The daughter of Philadelphia's former fire commissioner is the latest - and youngest - candidate in next year's already crowded at-large race for City Council.

Jenné Ayers, who turned 26 Tuesday, announced her bid in front of the Free Library's main library on Logan Square beside her father, Lloyd, who retired in June after nearly 10 years as commissioner and 40 as a firefighter.

Jenné Ayers, a graduate of Masterman High School and Harvard University who is completing her law degree at Yale University, said she wanted to bring "a breath of fresh air" to Council.

If elected, she would become one of the youngest Council members in history.

"I am not running just to represent young people. I am running for City Council at large to represent all of Philadelphia," she said at a news conference. "Let's make sure our city government is transparent, responsive, and puts the people first."

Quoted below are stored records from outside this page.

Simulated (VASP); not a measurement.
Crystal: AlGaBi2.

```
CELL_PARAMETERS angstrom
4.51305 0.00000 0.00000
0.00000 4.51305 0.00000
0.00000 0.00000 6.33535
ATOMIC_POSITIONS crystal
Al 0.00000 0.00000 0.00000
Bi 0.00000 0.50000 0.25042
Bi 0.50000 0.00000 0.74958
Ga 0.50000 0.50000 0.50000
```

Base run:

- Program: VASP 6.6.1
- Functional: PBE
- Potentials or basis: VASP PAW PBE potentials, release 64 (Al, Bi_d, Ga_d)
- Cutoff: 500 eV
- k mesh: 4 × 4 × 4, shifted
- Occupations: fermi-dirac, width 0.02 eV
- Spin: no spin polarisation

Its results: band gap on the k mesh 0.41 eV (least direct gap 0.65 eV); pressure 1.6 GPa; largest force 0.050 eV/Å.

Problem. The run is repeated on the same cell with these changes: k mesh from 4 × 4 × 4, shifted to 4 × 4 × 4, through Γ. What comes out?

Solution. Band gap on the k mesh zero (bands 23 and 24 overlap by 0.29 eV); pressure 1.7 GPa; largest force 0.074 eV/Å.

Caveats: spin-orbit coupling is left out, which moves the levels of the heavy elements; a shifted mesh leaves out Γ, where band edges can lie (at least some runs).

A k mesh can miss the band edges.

She won't finish law school until weeks after the May 19 Democratic primary, but she said she would commute to Connecticut once or twice a week for her few remaining credits, leaving plenty of time to campaign from her home in Roxborough.

Ayers said she is in compliance with the City Charter, since Roxborough is her permanent residence.

Hers is the newest name on a long list of declared at-large candidates that is still expected to grow. It includes former City Councilman Frank Rizzo Jr.; George Matysik, director of government affairs and public policy at the Philabundance regional food bank; and Isaiah Thomas, who ran at large in 2011. Thomas is associate dean of students at Sankofa Freedom Academy, a K-12 charter school.

Also running is Sherrie Cohen, a lawyer with the Tenant Union Representative Network and daughter of the late Councilman David Cohen. In 2011, Sherrie Cohen came within 2,000 votes of unseating Councilman James Kenney for an at-large seat.

Paul Steinke, general manager of Reading Terminal Market, is quitting that job to run for Council. His formal announcement is scheduled for Jan. 13.

The candidates each hope to unseat one of five Democratic at-large incumbents: Blondell Reynolds Brown, W. Wilson Goode Jr., William Greenlee, Kenney, and Ed Neilson.

The charter allots two at-large seats to the minority party. On the Republican side, GOP ward leaders James Williams, head track coach at Cheyney University, and Matthew Wolfe, a lawyer and former deputy state attorney general, are vying for the seats of incumbents David Oh and Dennis O'Brien. Wolfe ran unsuccessfully in the spring special election to fill Bill Green's seat.

Candidates run citywide for the seven at-large seats on the 17-member Council. Larry Ceisler, a longtime political consultant, said much depends on ballot positions, which are randomly assigned in the spring.

"By the end of this, there could be somewhere between 17 and 25 candidates, but a lot of people put their names out there and get their petitions and see what kind of [ballot] position they get," Ceisler said of the at-large races. "If a person grabs one of the first five positions, they become formidable."

He said the tone of the mayor's race might matter - if it's highly critical of the status quo, that could affect how voters view Council incumbents.

"I think incumbency isn't necessarily going to be an advantage in 2015," Ceisler said. "I think people want a City Council that's going to work with the mayor. No one expects them to work for the mayor, but I think there is a real dissatisfaction with how government's running."

The deadline for candidates to file nominating petitions is March 10.